This is a guest post by Monica Valentine, Program Specialist in the Library’s Young Readers Center, and Megan White, Visitor Services Specialist in the Library’s Visitor Engagement Office.
Today marks the 57th anniversary of the March on Washington. The legacy and memory of U.S. Representative John Robert Lewis, who passed away last month, is sure to loom large over any commemoration of this event. Lewis, at 23, was the youngest keynote speaker at the march, where he addressed a group of more than 200,000. The event has come to symbolize the civil rights movement of the 1960s.

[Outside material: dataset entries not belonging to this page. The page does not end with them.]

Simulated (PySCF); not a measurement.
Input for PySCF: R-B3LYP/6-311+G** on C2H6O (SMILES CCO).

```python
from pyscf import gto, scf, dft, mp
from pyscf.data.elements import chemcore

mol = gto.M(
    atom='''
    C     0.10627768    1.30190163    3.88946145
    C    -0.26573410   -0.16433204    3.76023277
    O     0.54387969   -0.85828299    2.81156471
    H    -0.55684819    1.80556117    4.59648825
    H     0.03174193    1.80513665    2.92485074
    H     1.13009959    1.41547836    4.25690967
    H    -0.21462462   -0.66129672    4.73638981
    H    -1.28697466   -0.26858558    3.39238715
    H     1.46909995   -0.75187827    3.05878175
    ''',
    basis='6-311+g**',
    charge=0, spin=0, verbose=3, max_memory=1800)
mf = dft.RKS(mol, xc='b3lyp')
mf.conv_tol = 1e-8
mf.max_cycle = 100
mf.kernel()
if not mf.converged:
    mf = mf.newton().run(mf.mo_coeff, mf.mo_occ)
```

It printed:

In December of 2015, 60 years since the arrest of Rosa Parks in Montgomery, Lewis and co-author Andrew Aydin spoke to a group of DC area 7th graders at the Young Readers Center about his life as chronicled in their award winning graphic novel series March. With a humble and gentle spirit, Lewis shared some of what he learned and experienced over his remarkable journey. He traced his life from raising chickens on his father’s farm to the unfairness of the Jim Crow Laws in the south to his decision to “get in the way” and get in what he described as “good trouble” to change those laws. Attributing the arrest of Rosa Parks as the spark for his actions, Lewis described meeting Parks at 17 and later meeting the Reverend Dr. Martin Luther King who introduced him to “the way of peace, the way of non-violence,” which shaped his life. He went on to become the chairman of the Student Nonviolent Coordinating Committee, known as SNCC, which was one of the groups that organized the March on Washington. He urged the students “to continue to read, never give up, never become bitter, never hate, hate is too heavy a burden to bear.”
Lewis also shared an intimate moment from his 33 years of service in the U.S. House of Representatives representing Georgia’s 5th district. He described a visit from a man who had beaten him and his white seatmate on a bus as they returned from the freedom rides in the 1960s. At this time, in his seventies and accompanied by his son in Lewis’s congressional office, the man apologized and asked Lewis, “Will you forgive me?” Tears and an embrace followed. Lewis told the students that this moment was made possible by “the power of peace, the way of love, and the way of non-violence.” He went on to share, “when people tell me nothing has changed I feel like saying, come and walk in my shoes. I’ll show you a change.”
Lewis and Aydin’s March is not the first graphic novel about the Civil Rights Movement. It joins a tradition of comics going at least as far back as 1957 when “Martin Luther King and The Montgomery Story” was published by the Fellowship of Reconciliation. This 16 page story wasn’t popular in comic book circles, but it was read widely in civil rights groups, churches, and schools. It even inspired activists as far away from Montgomery as Latin America, South Africa, and Vietnam.
In the spirit of John Lewis’s “good trouble,” for this year’s anniversary of the March on Washington, consider talking with your children or students about times when a peaceful approach solved a problem or resolved a disagreement and create a comic strip to recount the story. You can also watch Lewis discuss March at the 2014 National Book Festival, March II in a talk at the Young Readers Center, and March III at the 2016 National Book Festival, or hear more accounts of the march in oral histories from the Civil Rights History Project.